Categories Business Life

6 tips to effectively communicate change

Change is inevitable, right? But let’s face it, nobody likes change. It pushes us out of our comfort zone, makes us anxious and creates uncertainty. Any company must confront transformation and changes at some point. Often though it’s a positive change: you’re moving to a fancy new office, or getting a new coffee machine! Other times, changes are more disruptive: you’re announcing a merger and there will be redundancies. Are you ready to communicate change effectively?

The days when employees would do something just because the boss says so are long gone. In the current business environment, labor mobility is the norm and executives must focus on the human impact when implementing their plans if they do not want to see talent flee. Whether the goal is to implement a deep organizational change, or a minor variation of the way working and tools, resistance to change will happen.

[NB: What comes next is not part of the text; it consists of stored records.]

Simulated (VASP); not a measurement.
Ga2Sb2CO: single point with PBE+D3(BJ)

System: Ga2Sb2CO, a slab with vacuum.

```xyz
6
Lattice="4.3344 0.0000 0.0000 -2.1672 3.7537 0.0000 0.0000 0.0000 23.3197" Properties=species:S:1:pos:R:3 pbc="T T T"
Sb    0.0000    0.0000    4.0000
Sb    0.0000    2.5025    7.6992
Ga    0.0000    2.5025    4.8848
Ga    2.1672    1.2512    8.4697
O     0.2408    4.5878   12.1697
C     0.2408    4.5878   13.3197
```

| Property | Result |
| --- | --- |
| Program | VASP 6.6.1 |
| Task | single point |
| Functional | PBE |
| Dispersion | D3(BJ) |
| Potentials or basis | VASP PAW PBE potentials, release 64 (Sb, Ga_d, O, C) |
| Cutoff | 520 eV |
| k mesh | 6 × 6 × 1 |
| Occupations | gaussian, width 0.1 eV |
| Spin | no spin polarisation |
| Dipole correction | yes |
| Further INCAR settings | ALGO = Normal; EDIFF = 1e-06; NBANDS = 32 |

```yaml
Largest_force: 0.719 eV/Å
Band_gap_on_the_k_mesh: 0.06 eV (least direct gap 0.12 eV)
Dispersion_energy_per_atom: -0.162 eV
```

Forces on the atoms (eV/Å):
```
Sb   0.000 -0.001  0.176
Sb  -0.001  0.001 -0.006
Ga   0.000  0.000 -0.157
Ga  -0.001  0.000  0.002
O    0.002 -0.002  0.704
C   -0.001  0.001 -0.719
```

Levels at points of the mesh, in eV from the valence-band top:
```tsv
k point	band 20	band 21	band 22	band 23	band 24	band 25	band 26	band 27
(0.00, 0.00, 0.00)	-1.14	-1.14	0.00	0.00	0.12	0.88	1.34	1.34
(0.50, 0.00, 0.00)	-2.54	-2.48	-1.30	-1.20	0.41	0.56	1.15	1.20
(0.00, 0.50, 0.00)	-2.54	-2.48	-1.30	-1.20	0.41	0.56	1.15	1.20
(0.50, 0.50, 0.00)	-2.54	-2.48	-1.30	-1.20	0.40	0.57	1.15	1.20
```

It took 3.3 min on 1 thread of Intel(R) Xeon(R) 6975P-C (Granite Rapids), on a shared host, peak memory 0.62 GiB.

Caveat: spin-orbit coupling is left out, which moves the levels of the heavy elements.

Group of employees in a coffee shop discussing about how to communicate change

Managing corporate change

Involve your communications experts early and draft plan. To prepare for a smooth transition communication is vital. Your team needs to know what the changes are, and why it needs to be made; clarity and transparency will pay off in the long run. Don’t forget to also justify the plans, i.e what are the benefits for the company, AND the individual?

When drafting your communications plan, keep in mind these tips and best practices to effectively communicate change.

  1. Communicate early

Don’t feed the rumor! Many management teams avoid communicating change until everything is said and done. Remaining tight-lipped increases uncertainty and adds surprise to the mix. Get ahead and communicate change early. It’ll give you the advantage of managing expectations and show that you’re being as transparent as possible.

  1. Be honest and clear

Especially when your change could be perceived as negative, be clear and honest in your communication. Don’t sugarcoat it or use unclear jargon – your employees will simply see through this. Use simple, straightforward language to gain your team’s trust and confidence.

  1. Anticipate the root cause of resistance to change

Lack of trust in leadership or motivation, skepticism, fear… There can be a number of reasons why your team will resist change. Before the process starts, think which will be the main cause preventing your team from getting on board with the changes and identify how these obstacles can be overcome.

  1. Don’t forget to answer how will it affect me?

Address the human side, speak to the individual. Change is both an institutional journey and a personal one. Keep your staff informed and listen to their concerns.

  1. Use a variety of communication vehicles

Avoid the mistake of thinking work is done after posting to your intranet or sending a company-wide email. Communicate change over a long period of time and make use of different pathways, from face-to-face team meetings to newsletters or even video messages. Prepare a healthy mix of channels for effective communication. Redundancy and repetition will be helpful.

  1. Seek feedback

There’s no better way of engaging and motivating your team that asking for participation and involvement. Allow employees to ask questions and be ready to reply all of them clearly and honestly.